Question : 81. Which of the following accounts would most likely not require : 1228497

 

81. Which of the following accounts would most likely not require an adjusting entry in the future? 
A. Unearned subscriptions revenue
B. Office supplies
C. Utilities payable
D. Prepaid rent

82. On December 31, 2011, The Bates Company’s revenues total $300,000 and expenses total $160,000 before consideration of the following:
? Accrued wages total $11,000;
? Accrued revenues total $36,000;
? Depreciation expense is $17,000;
? Rental revenue of $9,000 was earned; the rent was prepaid by a tenant and was recorded by Bates as unearned rent revenue;
? The income tax rate is 40%.
What is Bates’ net income after consideration of the above information? 
A. $94,200
B. $157,000
C. $140,000
D. $88,800

83. Which of the following statements is correct? 
A. Balance sheet accounts are permanent accounts and do not retain their balances from one period to the next.
B. Balance sheet accounts are temporary accounts and do retain their balances from one period to the next.
C. Income statement accounts are permanent accounts and do retain their balances from one period to the next.
D. Income statement accounts are temporary accounts and do not retain their balances from one period to the next.

84. Which of the following will result in an increase in earnings per share? 
A. Accruing expenses at year-end.
B. Selling additional shares of common stock during the year.
C. Accruing revenue at year-end.
D. Receiving cash from a tenant which was recorded as unearned revenue.

85. Which of the following statements regarding earnings per share is not correct? 
A. It can be reported on the income statement.
B. The numerator is net income.
C. The denominator is the average number of shares of common stock outstanding.
D. It doesn’t have to be disclosed on the income statement or the notes to the financial statements.

86. Which of the following statements does not correctly describe the relationship between the income statement and the ending retained earnings balance? 
A. Net income increases the ending balance of retained earnings.
B. A net loss decreases the ending retained earnings balance.
C. A net loss does not affect the ending retained earnings balance.
D. Net income and net loss both affect the ending retained earnings balance.

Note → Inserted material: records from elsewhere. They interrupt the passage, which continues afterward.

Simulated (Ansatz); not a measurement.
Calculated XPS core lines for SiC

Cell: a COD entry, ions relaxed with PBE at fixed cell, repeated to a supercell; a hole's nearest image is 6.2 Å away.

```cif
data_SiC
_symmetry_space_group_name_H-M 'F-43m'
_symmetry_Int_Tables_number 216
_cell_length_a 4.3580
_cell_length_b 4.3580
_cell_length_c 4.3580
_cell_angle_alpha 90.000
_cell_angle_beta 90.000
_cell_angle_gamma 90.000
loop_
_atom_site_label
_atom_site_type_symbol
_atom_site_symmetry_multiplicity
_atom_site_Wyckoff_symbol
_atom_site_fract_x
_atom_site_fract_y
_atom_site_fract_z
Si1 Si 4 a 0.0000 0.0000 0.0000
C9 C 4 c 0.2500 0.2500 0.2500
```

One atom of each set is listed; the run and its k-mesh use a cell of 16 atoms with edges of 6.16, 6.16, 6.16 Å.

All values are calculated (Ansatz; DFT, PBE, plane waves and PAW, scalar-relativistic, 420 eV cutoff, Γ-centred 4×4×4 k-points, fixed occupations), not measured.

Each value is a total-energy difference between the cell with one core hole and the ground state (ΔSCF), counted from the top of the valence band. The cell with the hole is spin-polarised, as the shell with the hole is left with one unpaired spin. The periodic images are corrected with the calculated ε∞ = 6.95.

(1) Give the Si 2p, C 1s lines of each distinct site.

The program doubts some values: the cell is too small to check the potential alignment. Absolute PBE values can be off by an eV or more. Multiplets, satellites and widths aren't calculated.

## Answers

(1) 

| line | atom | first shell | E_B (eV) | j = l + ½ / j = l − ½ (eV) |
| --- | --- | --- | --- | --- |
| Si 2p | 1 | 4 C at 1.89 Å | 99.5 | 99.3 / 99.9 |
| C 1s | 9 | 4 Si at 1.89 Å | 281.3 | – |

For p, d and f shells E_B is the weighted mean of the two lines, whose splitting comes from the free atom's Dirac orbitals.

87. Which of the following statements regarding the balance sheet is false? 
A. Property and equipment is reported at book value.
B. Assets are reported in the order of liquidity.
C. Current liabilities are obligations to be paid with current assets.
D. It is a period of time financial statement.

88. A calendar year reporting company preparing its annual financial statements should use the phrase “As of December 31, 2011” in the heading of which financial statements? 
A. On all of the required financial statements.
B. On only the income statement.
C. On the income statement and balance sheet, but not the statement of cash flows.
D. On the balance sheet only.

89. The declaration and payment of a $5,000 dividend by JLH Company would be reported on which of JLH’s financial statements? 
A. The income statement only.
B. The statement of stockholders’ equity and statement of cash flows.
C. The balance sheet only.
D. The statement of stockholders’ equity only.

90. Which of the following transactions will not decrease the net profit margin ratio? 
A. Accruing interest expense at year-end.
B. The recording of depreciation expense.
C. Using cash to pay for previously accrued salaries.
D. Accruing utilities expense at year-end.